Question: How much does a motorcycle oil change cost on average?
A few months ago, I needed to get the oil changed on a Suzuki DL-650 and wondered what the cost would be. I called a dealer for a quote, then took the bike to the shop. Here’s a breakdown of the price for my machine in Illinois; your price may differ.
The cost of an oil change from a dealer will probably be dependent on your bike, the cost of supplies, and how long it takes.
Keep in mind the oil change on a Suzuki V-Strom is easy, which is not the case with all motorcycles.
- Castrol POWER1 4T with Power Release Formula is designed specifically for bikers who love the exhilaration of riding
- Advanced, full synthetic, premium quality engine oil designed for 4-stroke motorcycles
- It has been tested and proven to deliver superior acceleration at the touch of the throttle as it flows fast and minimizes internal engine friction
- Exceeds Specifications API SL, JASO MA-2
- Suitable for all makes of 4-stroke bikes, both carburetor and fuel injected. Always follow the vehicle manufacturer's recommendations
- Engineered and tested to ensure performance in Harley-Davidson Motorcycles
- Full synthetic formulation provides excellent oil flow over a wide temperature range
- Provides excellent protection against thermal and viscosity breakdown at higher temperatures generated by air cooled, V-Twin engines
- Delivers proven wet clutch performance for smooth operation and advanced protection
- Exceeds Specifications API SL, JASO MA-2
- 1 gallon, 10W40
- Genuine OEM Honda oil
- HONDA set the standard for motorcycle oil when it introduced GN4 way back in 1975
Affiliate links / Images from Amazon Product Advertising API
My total cost: $90.02 + 135 minutes of my time
I had the dealer change my oil, and here is a price and time breakdown.
The original Suzuki oil filter cost $13.99 and the oil cost $12.48 for 2.5 quarts of 10W-40 motorcycle-specific oil. (There is a difference between motorcycle oil vs car oil, which explains the higher cost for oil.) The parts cost total was $26.47.
The labor total was $58.46, with the total time for service taking about 45 minutes. Ride time to the shop was 90 minutes round-trip.
The service included additional preventative maintenance and checks.

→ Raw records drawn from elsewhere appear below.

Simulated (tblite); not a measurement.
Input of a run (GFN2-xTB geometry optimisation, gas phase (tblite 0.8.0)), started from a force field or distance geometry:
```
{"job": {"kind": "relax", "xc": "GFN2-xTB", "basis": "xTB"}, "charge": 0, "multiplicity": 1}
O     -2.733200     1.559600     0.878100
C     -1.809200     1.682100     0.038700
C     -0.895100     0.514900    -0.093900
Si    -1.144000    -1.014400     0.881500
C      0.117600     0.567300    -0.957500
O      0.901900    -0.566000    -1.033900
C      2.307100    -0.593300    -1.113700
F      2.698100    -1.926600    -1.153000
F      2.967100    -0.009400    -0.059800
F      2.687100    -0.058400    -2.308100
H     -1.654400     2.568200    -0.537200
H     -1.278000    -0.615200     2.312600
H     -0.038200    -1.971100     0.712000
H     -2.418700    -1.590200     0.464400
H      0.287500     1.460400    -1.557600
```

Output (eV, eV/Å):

According the receipt, it included checking the battery, gear oil, antifreeze level; clutch, throttle, brake, steering and suspension operation; tire pressure, chain adjustment and lube; spark plugs; electrical components working; lubing grease fittings; clean or replacing air filter; axle torqued; and instruments checked.
Shop supplies cost $2.92 and Illinois sales tax was $2.17.
When all was said and done, I paid $90.02 for a motorcycle oil change at the dealer. The price included parts, labor, shop supplies, and sales tax.
I spend 135 minutes getting the task completed, along with driving time. (Side note: I was able to get use out of my new motorcycle throttle lock.) It was time- and money-expensive, I think.
How much should an oil change cost?
I did a quick search on the Internet and found that others were reporting similar motorcycle dealer oil change prices. I saw costs ranging from $50 to $200.
Is the cost worth it? It depends, I think.
It depends on the time required for the service, including ride time; your mechanical skill level; your bike; and many other factors.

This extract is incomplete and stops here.